Understanding Kubernetes’ tools/cache package: part 7

In part 6 of this series (you can start at the beginning if you want) we arrived at a reasonably complete structural view of sharedIndexInformer and all the concepts it leads to.

Now it’s time to look at the behavioral aspects of all this.

WordPress appears to scale all image uploads, so you’re going to have to squint a lot.  I’ve also created a Dropbox link to the full-size image.

In the diagram below, I’ve used UML 2.0 constructs.  Specifically, filled arrowheads represent synchronous calls, open arrowheads on solid lines represent asynchronous calls, and open arrowheads on dotted lines represent return values.  Frames labeled alt are, following UML 2.0, conditional branch points.  Lastly I’ve simplified a few things with stereotypes that I hope are reasonably self-explanatory.

ControllerSequence

This diagram starts with someone or something calling the Run function on a sharedIndexInformer.  The Run function creates a new DeltaFIFO, passing it the MetaNamespaceKeyFunc as its KeyFunc, and the sharedIndexInformer‘s Indexer (which is also a KeyLister and a KeyGetter, but you can’t tell from just looking at the code).

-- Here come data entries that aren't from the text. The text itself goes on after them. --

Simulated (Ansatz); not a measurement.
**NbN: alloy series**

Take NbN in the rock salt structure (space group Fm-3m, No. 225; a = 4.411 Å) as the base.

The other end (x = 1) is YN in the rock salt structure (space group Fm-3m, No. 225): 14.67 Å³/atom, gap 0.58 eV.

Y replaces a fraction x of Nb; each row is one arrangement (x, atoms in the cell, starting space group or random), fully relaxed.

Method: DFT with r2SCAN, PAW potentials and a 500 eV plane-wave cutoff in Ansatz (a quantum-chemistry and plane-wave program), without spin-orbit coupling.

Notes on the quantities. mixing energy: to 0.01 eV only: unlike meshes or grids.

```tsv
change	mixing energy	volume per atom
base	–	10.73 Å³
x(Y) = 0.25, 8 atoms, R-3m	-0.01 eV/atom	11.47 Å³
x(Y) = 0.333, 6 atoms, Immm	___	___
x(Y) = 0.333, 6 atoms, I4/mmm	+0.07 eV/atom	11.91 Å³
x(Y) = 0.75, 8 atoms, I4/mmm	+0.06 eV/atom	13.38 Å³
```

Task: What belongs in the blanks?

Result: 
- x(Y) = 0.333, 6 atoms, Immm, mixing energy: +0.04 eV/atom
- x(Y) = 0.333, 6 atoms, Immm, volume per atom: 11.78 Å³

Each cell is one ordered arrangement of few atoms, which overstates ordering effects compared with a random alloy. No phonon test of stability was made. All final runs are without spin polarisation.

Then, the Run function creates a new Controller, which I’ve looked at in some detail in part 2, and calls its run function asynchronously.  The sharedIndexInformer‘s Run function now blocks until explicitly closed.

The new Controller‘s run function creates a new Reflector which for the purposes of this series you can just handwave over: trust that by using its embedded ListerWatcher it accurately puts Kubernetes resources into its store, which happens to be the DeltaFIFO created earlier.

At this point, we have, at a high level, a Rube Goldberg machine that replicates Kubernetes resources into a DeltaFIFO.  If a new Pod shows up in Kubernetes, for example, then it shows up in the DeltaFIFO.

Now the Controller‘s run enters an endless-until-explicitly-stopped loop where it calls the Controller‘s processLoop function every second.

The processLoop function drains the DeltaFIFO of the items placed in it on a separate thread by the Reflector.  The DeltaFIFO, in other words, is (as the name states) a buffered queue where the producer is effectively Kubernetes itself by way of a Reflector, and the consumer is (effectively) whatever function was supplied to the Controller when it was built.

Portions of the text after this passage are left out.